In the second study, we use the GEM-2 to investigate slush from sea water flooding snow-covered sea ice. In Antarctica, this promotes snow-ice formation, contributing up to 25 % of ice thickness in young first-year ice in the Weddell Sea, while in the Arctic, it is rarer but may become more common under climate change, additionally posing travel safety concerns for Arctic communities. We showed that multi-frequency EM sounding can resolve slush and ice plus snow thickness jointly, with the optimal frequency combination achieving mean absolute errors below 5 cm for slush up to 60 cm in inversions of modelled data. Field surveys in Qikiqtarjuaq, Nunavut, Canada, confirmed robustness under variable conditions for slush up to 20 cm. A reliable height-step calibration routine using a wooden ladder was established and calibration parameters remained stable over two weeks for a GEM-2 sensor of the latest generation. In Antarctica, the combination of platelet ice and surface slush measurements could enable more accurate assessments of sea ice mass balance changes. In the Arctic, this work represents an initial step towards developing an operational system that can support local communities in mapping hazardous areas.

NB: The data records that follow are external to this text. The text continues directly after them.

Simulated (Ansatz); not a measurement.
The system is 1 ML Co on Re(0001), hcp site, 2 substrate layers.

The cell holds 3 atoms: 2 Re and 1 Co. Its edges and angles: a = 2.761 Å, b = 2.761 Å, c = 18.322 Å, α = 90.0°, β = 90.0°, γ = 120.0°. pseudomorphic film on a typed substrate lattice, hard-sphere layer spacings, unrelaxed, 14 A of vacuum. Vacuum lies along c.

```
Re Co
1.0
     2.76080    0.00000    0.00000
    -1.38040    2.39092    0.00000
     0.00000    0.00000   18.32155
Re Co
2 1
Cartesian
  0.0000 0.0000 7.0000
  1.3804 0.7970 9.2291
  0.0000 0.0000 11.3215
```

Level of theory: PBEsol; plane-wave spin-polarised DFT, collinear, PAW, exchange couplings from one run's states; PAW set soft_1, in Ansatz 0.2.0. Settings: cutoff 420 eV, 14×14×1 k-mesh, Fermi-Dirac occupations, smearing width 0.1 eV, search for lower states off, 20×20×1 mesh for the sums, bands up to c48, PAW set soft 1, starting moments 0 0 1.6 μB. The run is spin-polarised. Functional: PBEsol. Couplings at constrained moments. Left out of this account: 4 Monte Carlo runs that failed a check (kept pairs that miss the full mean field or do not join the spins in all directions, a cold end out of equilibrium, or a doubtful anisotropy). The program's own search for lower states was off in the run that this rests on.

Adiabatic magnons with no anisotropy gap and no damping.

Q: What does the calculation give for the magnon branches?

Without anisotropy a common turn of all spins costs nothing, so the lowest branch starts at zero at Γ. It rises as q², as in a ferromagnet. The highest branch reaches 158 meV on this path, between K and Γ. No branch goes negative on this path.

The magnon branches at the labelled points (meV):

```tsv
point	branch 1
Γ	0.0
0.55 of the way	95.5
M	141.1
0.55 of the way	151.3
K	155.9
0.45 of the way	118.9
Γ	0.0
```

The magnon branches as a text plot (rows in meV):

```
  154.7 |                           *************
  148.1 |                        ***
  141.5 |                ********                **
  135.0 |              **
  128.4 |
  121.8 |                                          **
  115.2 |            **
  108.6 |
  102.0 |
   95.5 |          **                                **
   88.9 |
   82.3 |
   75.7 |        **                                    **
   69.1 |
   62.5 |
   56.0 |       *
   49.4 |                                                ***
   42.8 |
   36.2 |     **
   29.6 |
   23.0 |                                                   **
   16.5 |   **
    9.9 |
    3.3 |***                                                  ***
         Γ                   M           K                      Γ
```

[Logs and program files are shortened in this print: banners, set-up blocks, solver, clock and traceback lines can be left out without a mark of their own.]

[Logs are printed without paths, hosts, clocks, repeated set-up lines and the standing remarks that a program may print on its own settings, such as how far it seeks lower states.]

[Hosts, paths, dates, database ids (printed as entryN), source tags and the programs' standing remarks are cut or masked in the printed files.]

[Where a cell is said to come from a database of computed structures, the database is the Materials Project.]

Because access to potentially hazardous ice, particularly thin or slush-covered areas, is restricted when using an EM sensor mounted on a sled pulled by a snowmobile, we tested a drone-based system to extend its operational reach. A GEM-2 combined with custom altitude and attitude monitoring was flown as suspended load or sled-towed by a drone over landfast sea ice near Qikiqtarjuaq, Nunavut, Canada. Drone hover tests caused high EM noise at a 4 m distance, decreasing below thresholds required for 5 cm thickness resolution at 7 m. An in-flight calibration was tested, and the resulting calibrated EM signals differed only slightly from those obtained with ladder-based calibration, confirming effective calibration without the use of a ladder. When the GEM-2 was used with the drone, the thickness profiles agreed well with drill hole measurements, with mean thickness differences below 10 cm and closely matching thickness distributions. Flight stability was high, with sensor roll and pitch standard deviations below 3° and maxima around ±10°, ensuring reliable sensor orientation. These results confirm that the drone-borne EM sensor can provide accurate ice thickness measurements while minimizing operator risk and enabling surveys over thin or hazardous ice.

Together, these studies advance EM methods for mapping sub-ice platelet and slush layers and introduce innovative approaches for airborne thickness surveys. By providing high-resolution, field-validated tools, this work enhances our ability to monitor and understand the mass balance and structural complexity of polar sea ice and improve safety on sea ice.